The Australian dollar slipped to a 19-month low and is expected to fall even further, amid signs the US economy is recovering faster than expected while growth here softens.
The dollar lost half a cent when it sank to US95.55¢ on Wednesday morning, and sank further at the start of European trade.
It traded at US95.57¢ late on Wednesday and was under pressure against other major currencies, trading at 97.22 yen and 74.25 euro cents.
The falls came as Pimco, the world's biggest bond manger, said Australia was joining other countries in facing a period of slower economic growth and lower investment returns.
The Australian dollar in May recorded the second-biggest fall among global currencies against the greenback at 7.61 per cent, behind the South African rand, another commodity currency.
The Reserve Bank's trade-weighted index - which measures the dollar against a broad basket of currencies - weakened from 80 on April 12 to 73.5 on Wednesday. This is one of the sharpest falls since the financial crisis.
"Once thought impregnable, the [Australian dollar] suddenly looks vulnerable as the market focuses in on the retreating resources sector, improving US economy and weakening sentiment in China," RBS senior currency strategist Greg Gibbs said. "Now the dam wall has been broken, there is a lot of built-up tension still to be released."
Richard Yetsenga, ANZ's head of global markets research, said US96¢ had been a key support level for the Australian dollar. "It just went through some stops and through 96," he said. "The underlying trend in the Australian dollar is down as capital reallocates away from Asia and the commodity currencies."

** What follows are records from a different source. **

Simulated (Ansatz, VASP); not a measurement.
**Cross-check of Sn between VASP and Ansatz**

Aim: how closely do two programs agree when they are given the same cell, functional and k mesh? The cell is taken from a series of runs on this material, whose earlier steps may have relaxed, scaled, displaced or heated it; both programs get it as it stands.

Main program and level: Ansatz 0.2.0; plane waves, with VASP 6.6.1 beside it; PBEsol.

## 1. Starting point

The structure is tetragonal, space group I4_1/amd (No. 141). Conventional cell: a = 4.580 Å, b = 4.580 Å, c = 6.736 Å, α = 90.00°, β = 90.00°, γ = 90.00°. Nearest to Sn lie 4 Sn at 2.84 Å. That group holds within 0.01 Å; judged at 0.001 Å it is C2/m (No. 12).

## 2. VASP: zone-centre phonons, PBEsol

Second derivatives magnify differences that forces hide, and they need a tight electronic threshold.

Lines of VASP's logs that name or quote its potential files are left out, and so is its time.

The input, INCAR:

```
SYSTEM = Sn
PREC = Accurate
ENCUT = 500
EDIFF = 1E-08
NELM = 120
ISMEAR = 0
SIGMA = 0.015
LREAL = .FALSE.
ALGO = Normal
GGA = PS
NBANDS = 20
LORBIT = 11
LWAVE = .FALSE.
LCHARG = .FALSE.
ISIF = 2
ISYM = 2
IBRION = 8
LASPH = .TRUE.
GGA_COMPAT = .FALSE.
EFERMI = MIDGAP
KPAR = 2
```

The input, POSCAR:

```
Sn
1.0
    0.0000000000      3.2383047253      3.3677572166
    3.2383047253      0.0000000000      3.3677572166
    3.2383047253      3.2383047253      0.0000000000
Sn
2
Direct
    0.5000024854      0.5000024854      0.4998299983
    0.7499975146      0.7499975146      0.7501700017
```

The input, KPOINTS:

Data released on Wednesday shows the volume of construction work done fell a seasonally adjusted 2 per cent in the March quarter, disappointing economists who expected a 1 per cent rise.
Economists said the latest figures could be a drag on Australia's gross domestic product growth, ahead of the release of first-quarter GDP figures next Wednesday.
In contrast, the S&P/Case-Shiller index of US house prices reported its highest gain in seven years, while US consumer confidence soared to the highest level since 2008.
"Ten-year yields in the US, following on from the very good run of economic data, were reaching highs of 2.17 [per cent on Tuesday night]," Westpac chief currency strategist Robert Rennie said, adding that the Australian dollar was falling faster than expected on the back of the improving US figures. "That is a support for the US dollar. It's a stronger dollar story that is driving the weaker Australian dollar."
Also weighing on the Australian dollar are the capital expenditure intentions report for the March quarter, which will be released on Thursday, and the Reserve Bank's board meeting on Tuesday.
Financial markets are pricing in a 28 per cent chance of a 25-basis-points cut, and are tipping at least one more cut by the end of the year.
The US and Australian economic data came as Pimco flagged further interest rate cuts as the mining slowdown hits.
Pimco analysts Adam Bowe and Robert Mead said in a report on Wednesday that Australia was joining other countries in a "New Normal", a term coined by Pimco to describe slower economic growth and lower returns after the global crisis.